A new report from the Wall Street Journal provides some more insight into Apple’s ambitions for keeping its original video content as “family friendly” as possible. It was reported last year that Apple has aims to steer clear of the “edgier” content typically seen in many of the original shows from competitors like Netflix, Amazon, and HBO, but beyond simply looking at the types of shows the company has been ordering, it’s been less clear what the thought process has been behind the scenes. According to the WSJ report, the discussion gained steam when Tim Cook screened Apple’s first scripted drama, “Vital Signs” — a dark, semi-biographical tale of Dr. Dre that featured drugs, drawn guns, and an “extended orgy” — and axed the show outright as being “too violent,” adding “Apple can’t show this.” From that point, the message from the top within Apple has been to find high-quality shows that have top stars and broad appeal while steering well clear of gratuitous sex, profanity, or violence.

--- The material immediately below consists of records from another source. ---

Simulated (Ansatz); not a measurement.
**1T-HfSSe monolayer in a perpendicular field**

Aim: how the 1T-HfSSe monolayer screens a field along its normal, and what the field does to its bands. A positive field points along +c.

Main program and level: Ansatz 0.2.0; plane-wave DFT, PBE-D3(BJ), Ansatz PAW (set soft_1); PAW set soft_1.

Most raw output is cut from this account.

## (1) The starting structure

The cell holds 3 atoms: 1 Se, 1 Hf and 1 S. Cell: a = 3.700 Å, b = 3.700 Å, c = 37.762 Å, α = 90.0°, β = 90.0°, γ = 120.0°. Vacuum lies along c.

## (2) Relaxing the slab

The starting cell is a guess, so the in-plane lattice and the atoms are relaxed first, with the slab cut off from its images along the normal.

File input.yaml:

Part of the motivation behind this appears to be Apple maintaining its brand image, although it may also allow the company to carve out a niche for itself among many consumers who are looking for streaming services that are focused on producing quality, mainstream “family-friendly” content — something that’s almost non-existent among the big streaming players. Apple’s stance puts it in a unique position in Hollywood, walking a line that few other studios would even consider, and as the WSJ notes, the result has been to leave the company a bit out of step with the “triumphs of the video-streaming era,” which routinely feature original and critically-acclaimed shows from companies such as Amazon, HBO, and Netflix that include no shortage of rough language and “plenty of sex.”
Apple’s efforts to toe a cleaner line may also be contributing to the delays in launching its new video streaming service, with the company having already twice-postponed the launch, and a leading producer saying that the date may be pushed back again even further. Apple has already brought more than a dozen shows that fit well into its more “PG” objectives, including a series about Emily Dickinson, a drama on the life of NBA star Kevin Durant, and a partnership with Sesame Workshop to develop kids’ programming. The WSJ adds that of the roughly two-dozen shows Apple has in development, there are only a few that could even potentially “veer into TV-MA territory.” Perhaps ironically, the two executives at the head of Apple’s Worldwide Video Content team, Zack Van Amburg and Jamie Erlicht, previously oversaw the development of “Breaking Bad” for Sony Pictures, but are now required to devote considerable time to gaining approval from Apple CEO Tim Cook and SVP Eddy Cue.
While the duo have managed to push in some slightly edgier shows, such as an M. Night Shyamalan thriller series about a couple who lose a young child, even these have been been censored by Apple executives to avoid saying into religious or political subjects. Apple also replaced the showrunners for its planned reboot of Steven Spielberg’s “Amazing Stores”, with people familiar with the project stating that execs found the original team’s vision “a little dark.” Despite this, however, the company still has other potentially “TV-MA” content in production, such as the adaptation of Shantaram, a story about a man on the run from an Australian prison who is a former heroin addict and finds a new life in the underworld of Bombay, smuggling guns to Afghanistan.
Of course, despite the upsurge in edgier and more graphic content among the streaming and pay-TV networks, there are many successful network shows such and even streaming network hits that have little to no graphic content, and Apple is clearly banking on the belief that sex, profanity, and violence are not necessary for producing hit television shows.